I was at Dulles airport, May 25, 1972, along with thousands of other interested people, for a Travel related exposition, Transpo 72.
"On May 25, 1972, veteran test pilots Anthony LeVier and Charles Hall transported 115 crew members, employees, and reporters on a 4-hour, 13- minute flight from Palmdale, California, to Dulles Airport outside Washington, D.C., with the TriStar’s AFCS feature engaged from takeoff roll to landing. It was a groundbreaking moment: the first cross-country flight without the need for human hands on the controls. Fly-by-wire technology was here to stay." source: Lockheed Martin.
The Lockheed Tristar had serious, external events that crippled the company, such as the bankruptcy of Rolls Royce, the manufacturer of the only engine that would fit the central tail mounted engine housing.
The humans monitoring taxied to the runway, lined up, and pushed the 'Go' button, and the plane departed per a SID, joined the low, then hi altitude air routes, flew to the east, descended into the arrival routing, and landed. The Captain pushed the stop button, and taxied to the desired location on the ramp. Obviously, the FAA fully co operated in this flight plan, filed for the whole flight, no changes.
The state of the art mostly electro mechanical analog computers were very primitive compared to those we have today, but were capable of very high quality control of the control surfaces from outputs of the gyro's and navigation radio's. The digital matrixes properly coordinated such tasks as raising and lowering the landing gear. A combination controlled thrust and braking.
The Douglas DC 10 was old state of the art, came to market sooner, and cost much less, except on fuel efficiency. Fuel was much cheaper in those days.
Part of the Lockheed problem could have been the lack of skilled maintenance personnel to keep that equipment at top performance. I have had training in that field, in power plants that produce 250,000,000 watts from a single generator, we held out put voltage to less than 0.1 volt from the setting, hour after hour, untouched by the operators. Combustion air fuel balance was held to less than 1% oxygen, and no CO2 from the stack, while burning a train car load of coal per hour. All that was the result of tightly maintained analog computers, in the 1960's.

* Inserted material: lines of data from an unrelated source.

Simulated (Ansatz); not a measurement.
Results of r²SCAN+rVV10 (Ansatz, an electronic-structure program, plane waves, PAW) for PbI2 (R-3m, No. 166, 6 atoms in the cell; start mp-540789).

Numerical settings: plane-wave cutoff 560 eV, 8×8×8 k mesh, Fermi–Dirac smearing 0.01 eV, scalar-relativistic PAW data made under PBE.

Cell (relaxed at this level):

I think that aterpster has flown the Tristar, but the auto takeoff and auto land were not active on the planes he flew.
Airbus has heavily transferred the equipment failure response into their computer, there are many fewer switches and valves that the pilot can use for control of systems, and with the installation of local precision augmented GPS, plus locally updated taxi diagrams, auto taxi should be simple, relative to a few years ago.
John Deere uses that kind of augmented GPS to steer their tractors with such precision that the planter runs within 3 INCHES of the cultivator cuts. The farmer plots the edges of the field by driving around it, and sets the row and seed spacing, the John Deere does the rest, monitored by the farmer in the airconditioned cab, studying for his remote college course.
Today, the problem as I see it is that the FAA ATC must have a fully automated route and altitude control set up for the whole trip, in advance, and then adjust the clearance into the flight control computer, with the approval of the "Pilot monitoring", as the plane advances through the system. Unless another plane fails to comply with the clearance they received on the ground, no adjustments would be needed. Only the high volume airports would be likely to have much adjustments, but a missed approach would there cause a lot of "Recalculating"!
If the pilot died, no problem, the plane simply flies as now if communication is lost, per the last clearance received AND ACKNOWLEDGED. Other enroute planes would be route adjusted to keep that route available until the plane and dead pilot reaches the destination.
Perhaps the head cabin attendant would be equipped with a cockpit key, and would be advised to check on the unresponsive pilot? We do need to take care of Plan B!
This concept would be based on algorithms similar to email routing, with shortest route as the prime concern, and weather avoidance a close second. The airline's requested route and altitude would be the starting point, as they would have done a weather adjusted route, and altitude optimized for fuel burn.
Note that AI is not in this concept.